Tuesday, March 6, 2012

"Starlight"

There are a few songs that I can listen to again, again, and again.  I'm sure many people have these songs.  They are songs that are tied to particular events; they may help put people in certain moods.  What I have been most interested in recently is how certain songs or tunes give expression to certain emotions.    The music becomes a vehicle by which the unspeakable is expressed--unspeakable joy, exuberance, anger, melancholy, pain. 

When I listen to music for the work it does on me emotionally, the song I most readily turn to is "Starlight" by the Wailin' Jennys.  (Below is a youtube video with the song and lyrics, but I ask you not look at the video; the background picture will be distracting.)

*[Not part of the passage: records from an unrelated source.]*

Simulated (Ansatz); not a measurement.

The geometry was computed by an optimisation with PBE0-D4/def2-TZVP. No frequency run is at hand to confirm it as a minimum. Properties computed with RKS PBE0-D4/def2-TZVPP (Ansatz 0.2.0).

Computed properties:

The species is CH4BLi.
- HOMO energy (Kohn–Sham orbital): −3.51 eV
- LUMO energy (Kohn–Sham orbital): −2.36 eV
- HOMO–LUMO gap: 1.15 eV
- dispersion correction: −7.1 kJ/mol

When a song or tune rocks me to the core, I can't help but close my eyes and sink in to the experience of the music.  But a peculiar part of my experience of music is that songs rarely take me back to a particular place in my own memory, but to a place the song creates.  It is in this space that the song creates that I remember past emotions.  In hearing a new song that seems to promise to touch somewhere deep within me, I close my eyes to see where the music will take me.

This song brings me to the middle of a snowy field at night, a clearing miles wide surrounded by forest.  The only light is ambient.  Stars shine brightly against pitch black moonless night; the snow reflects the light back up to its source, as only snow can. The cold air is oppressive and makes breathing difficult. There are signs of civilization in the distance--power lines with no origin or destination in sight--but they seem so far off, and in the emotive space created by this song, civilization is not good enough.  Home--warmth-- is what I long for.  I imagine beginning to walk...in any direction... but never quite making it out of the field.  Yet the movement itself is important; the attempt to leave the frozen fields keeps some sense of hope alive.
The closest approximation to my mind's eye's view.

That sense of hope is a feeling muted in the song, but it is there.  This is not a song describing the hopeless, although I imagine that it is a song that would speak to one in pain and despair.  The song speaks of victimization, brokenness, pain, coldness, the dark night of existence...but...there is also resilience.  The lyrics and tune are plaintive, yet insistent.  A cry of defiance against the night after naming the pain.  "Take us home."

I was reminded of this song, and the images it conjures for me, a few months ago.  I've always experienced this song in my mind.  In my mind I've stood in the field.  I've laid in the snow staring at the stars. I've felt the heat of my body desert me for the surrounding air and the ground in that field, leaving me chilled.  I've walked with only the sound of boots crunching the snow in my ears. But I have never seen this field in what is commonly called reality. That changed in January.  

I was riding in the back of a friend's car on a trip to a retreat.  We were driving at night, due north from New Haven into Massachusetts.  Near the state line the urban landscape became rural and we crossed into snowy ground.  It was a welcome sight for me.  I am not often in the back seat on road trips anymore, but I took it as something of a treat that night.  We passed fields I have only imagined in listening to this particular song.  Sure, I have seen plenty of snow in my time in New Haven, but this was different.  In New Haven, snow becomes brown in a day, and nowhere qualifies as deserted. But here...along this road... moments would sometimes pass where, aside from the headlights and instrument panel of the care I was in, stars and moon were the only lights falling on fields of undisturbed snow.  I pressed my hand against the window, and felt the heat leave my body.  The song jumped into the realm of the intellectual, then reactivated the realm of the emotional, and finally entered the realm of the physical.  The song was finally in the flesh...in my flesh...a living expression of melancholies in which I have found myself.  

That night, I didn't find myself experiencing the melancholies and pain that I have taken with me to the snowy field.  I remembered them, like running my hand over healed scars, but they were not opened by the experience. Now I listen to the song to remind me of the reality of pain (and I know there will be a time that  I will return to the song for its expression of a truth within me); but the need for resilience is what is at the forefront in the song for me.  

And, now, I'm not in the middle of the field.  I've walked quite a distance...towards a light long ago seen, and it beckons still.